Signs for the Central Energy Trust Arena and the Awapuni Racecourse will be launched at the Palmerston North Conference and Function Centre, by Mayor Grant Smith, following Armistice Day commemorations in the Square. As well as signs marking the sites, wayfinding signs will be put up to help direct people to them. The new installations will bring the total number of Palmerston North sites with Poppy Places recognition to 30.
Palmerston North City Library Heritage Team Leader Lesley Courtney says Linton Military Camp’s first 11 Poppy Places signs are being launched alongside the final Palmerston North signs. “Eleven streets, on the eleventh of the eleventh month.” More Linton Camp signs will go up yearly.
Poppy Places is a national street recognition project that commemorates those who have served overseas in the armed services. Over the past four years, Palmerston North street and place signs with military connections have been embellished with a poppy symbol.

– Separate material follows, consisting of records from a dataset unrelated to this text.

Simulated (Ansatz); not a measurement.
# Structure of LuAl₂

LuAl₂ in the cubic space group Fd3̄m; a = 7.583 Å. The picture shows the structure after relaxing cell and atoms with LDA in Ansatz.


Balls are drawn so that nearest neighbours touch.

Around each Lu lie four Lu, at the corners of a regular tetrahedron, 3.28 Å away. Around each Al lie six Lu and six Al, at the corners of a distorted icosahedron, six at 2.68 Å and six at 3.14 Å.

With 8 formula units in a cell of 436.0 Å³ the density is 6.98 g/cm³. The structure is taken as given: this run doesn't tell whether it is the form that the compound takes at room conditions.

The Palmerston North Defence History Advisory Group has been the motivating body behind Poppy Places, with local businessman Stephen Parsons also playing an instrumental role. “This is quite an accomplishment because of the sustained effort to research our streets,” Courtney says.
Research work has been largely carried out by Evan Greensides, formerly of the library heritage team, now Senior Archivist at Archives Central.
“Each person’s story is an intimate window into conflicts that destroyed individual identity through overwhelming scale. It has been an honour and a privilege to memorialise these New Zealanders' sacrifice for our future with the Poppy Places project.”